Channel analytics, the often neglected sibling of customer analytics, presents significant opportunities for companies seeking to better their channel-related performance, especially those in industries with large distribution networks (such as financial institutions, telecoms operators, retailers, automotive distributors, etc.)…
In today’s marketplace, where the number of channels being utilized for providing service or conducting sales through has proliferated, companies are still managing them broadly – generally, we observe retail management (i.e. “own stores”, “partner stores”, “franchises”, etc.) and alternative channels management (i.e. web, app, etc.) concepts in use. This, however, is not enough, barely scratching the surface in regards to truly identifying the differences between and within channels, allowing for dynamic and unique management methods to be utilized. With ever-increasing pressures around managing the cost of sales, around increasing the level of service provided to customers as well as around competing fiercely with rivals for a dwindling number of potential clients, companies need to dive head-first into channel segmentation.

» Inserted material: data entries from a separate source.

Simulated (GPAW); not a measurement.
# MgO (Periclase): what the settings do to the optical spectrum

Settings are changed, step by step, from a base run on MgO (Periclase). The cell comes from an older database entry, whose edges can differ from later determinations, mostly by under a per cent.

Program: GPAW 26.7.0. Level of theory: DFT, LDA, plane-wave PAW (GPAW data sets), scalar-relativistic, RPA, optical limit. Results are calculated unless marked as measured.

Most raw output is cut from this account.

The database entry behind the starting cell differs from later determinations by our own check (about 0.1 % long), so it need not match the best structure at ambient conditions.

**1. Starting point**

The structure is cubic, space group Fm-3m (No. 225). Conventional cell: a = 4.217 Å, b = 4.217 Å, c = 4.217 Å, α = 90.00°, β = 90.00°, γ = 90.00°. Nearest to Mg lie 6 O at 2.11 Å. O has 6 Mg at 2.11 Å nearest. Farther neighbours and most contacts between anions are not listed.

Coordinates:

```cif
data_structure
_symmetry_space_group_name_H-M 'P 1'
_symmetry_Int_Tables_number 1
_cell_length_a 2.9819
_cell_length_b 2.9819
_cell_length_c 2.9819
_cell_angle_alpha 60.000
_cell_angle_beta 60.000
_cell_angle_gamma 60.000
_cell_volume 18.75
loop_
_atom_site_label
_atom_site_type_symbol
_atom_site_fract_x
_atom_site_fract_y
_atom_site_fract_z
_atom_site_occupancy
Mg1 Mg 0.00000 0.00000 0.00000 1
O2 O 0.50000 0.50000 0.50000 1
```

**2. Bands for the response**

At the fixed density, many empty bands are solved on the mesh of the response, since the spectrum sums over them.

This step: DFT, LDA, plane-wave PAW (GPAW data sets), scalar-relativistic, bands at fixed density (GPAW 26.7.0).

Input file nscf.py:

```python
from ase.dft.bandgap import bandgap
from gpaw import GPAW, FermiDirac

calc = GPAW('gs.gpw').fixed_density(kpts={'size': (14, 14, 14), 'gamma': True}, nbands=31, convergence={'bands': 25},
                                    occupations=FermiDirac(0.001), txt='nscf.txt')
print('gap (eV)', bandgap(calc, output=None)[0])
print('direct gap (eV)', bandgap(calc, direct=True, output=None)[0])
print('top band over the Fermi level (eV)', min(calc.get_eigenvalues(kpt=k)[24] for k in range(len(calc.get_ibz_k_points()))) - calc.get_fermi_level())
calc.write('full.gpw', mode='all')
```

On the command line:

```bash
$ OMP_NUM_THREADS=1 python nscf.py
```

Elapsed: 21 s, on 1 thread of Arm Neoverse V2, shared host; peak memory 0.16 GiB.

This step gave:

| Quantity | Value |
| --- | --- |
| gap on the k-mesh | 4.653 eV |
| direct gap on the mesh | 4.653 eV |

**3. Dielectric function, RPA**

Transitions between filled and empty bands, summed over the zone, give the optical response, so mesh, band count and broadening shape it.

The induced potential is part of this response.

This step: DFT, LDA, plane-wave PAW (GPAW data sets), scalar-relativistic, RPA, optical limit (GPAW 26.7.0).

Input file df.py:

Channel segmentation can do wonders on the bottom line of companies. A few years ago, a prime example of this was realized when an international software vendor utilized channel segmentation as the basis for boosting its partner program. The objective was to optimize the performance of its over 250,000 partners – the result? The company realized an over 300% increase in return on marketing investments (compared to pre-program performance).
More recently, even brands known for more standard format stores have started using segmentation to customize their channels to match local needs better. One example is Target, which has recently started evaluating smaller urban-format stores (City Targets); another, is Marks & Spencer, which has been piloting with store segmentation based on the profile of customers they will attract (like ‘family first’ stores with more emphasis on kids wear). The approach is not limited to retailers, with companies that have a reliance on brick and mortar investing in channel segmentation (banks, for example, 64% of which, according to a recent Asian Banker survey, have plans for segmenting branches) as well.
Channel segmentation relies on the same principles as customer segmentation – just as with customers, all your channel partners / branches are not the same, so why treat them the same? A telecoms dealer located in a commercial district with a sophisticated customer base that is interested in data products and devices cannot be supported in the same manner as another dealer located in a sub-urban area, with a more traditional customer base that is interested in money transfer services and recharge cards. While the first would require more advanced training materials, marketing collateral focused on more sophisticated products, and higher rewarding around data sales target realization, the second dealer’s needs would be totally different. Without proper channel segmentation, recognizing these differences and customizing strategies and actions would be impossible or incomplete and inconsistent at best.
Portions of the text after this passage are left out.